Time flies and Laura San Giacomo is 50 years old.
She was born on November 14 of 1961 and she’s had one of those strange low-boil Hollywood careers: she sticks around in the background like a character actor but gets roles like a lead.
Laura San Giacomo was 27 when she starred in sex, lies and videotape, the indie film which was a huge hit in 1989 but is remembered in name only now. (Anyone Netflix it recently?) As Cynthia, the sister having an affair with sleazy Peter Gallagher, she was very attractive indeed. That right there is where she should have become a big star, but it didn’t happen.
Next year she was Julia Roberts‘s good-natured hooker chum in Pretty Woman. That was an absurd film that should have killed the careers of everyone involved, but somehow didn’t. Instead San Giacomo got what looked like her big break as the love interest in Quigley Down Under, the film that was going to be Tom Selleck‘s big-screen breakthrough after Magnum, PI ended in 1988. (We’re going back a ways here.) But the film didn’t click and, as ingenue roles go, it was probably a bad sign that her character was named Crazy Cora.

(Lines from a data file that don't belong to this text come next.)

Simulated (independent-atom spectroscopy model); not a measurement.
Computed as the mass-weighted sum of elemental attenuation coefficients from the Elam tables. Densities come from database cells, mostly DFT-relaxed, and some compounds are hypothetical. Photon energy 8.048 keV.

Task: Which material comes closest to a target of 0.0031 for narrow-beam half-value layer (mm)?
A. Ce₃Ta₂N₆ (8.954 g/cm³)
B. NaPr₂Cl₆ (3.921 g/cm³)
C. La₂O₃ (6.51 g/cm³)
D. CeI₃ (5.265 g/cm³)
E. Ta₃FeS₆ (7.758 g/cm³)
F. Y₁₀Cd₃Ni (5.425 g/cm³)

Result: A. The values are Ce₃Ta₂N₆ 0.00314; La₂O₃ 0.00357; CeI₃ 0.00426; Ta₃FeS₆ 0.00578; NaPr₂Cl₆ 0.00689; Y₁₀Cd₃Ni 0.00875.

Still, they look great, right? There’s something wrong with a Hollywood where Julia Roberts becomes a mega-star and Laura San Giacomo gets the Crazy Cora parts. (To rephrase Jack Warner’s line about Ronald Reagan, “No, no: Laura San Giacomo for warm-hearted hooker. Julia Roberts for best friend.”)
Aside: With those looks, how did Tom Selleck not become a movie star?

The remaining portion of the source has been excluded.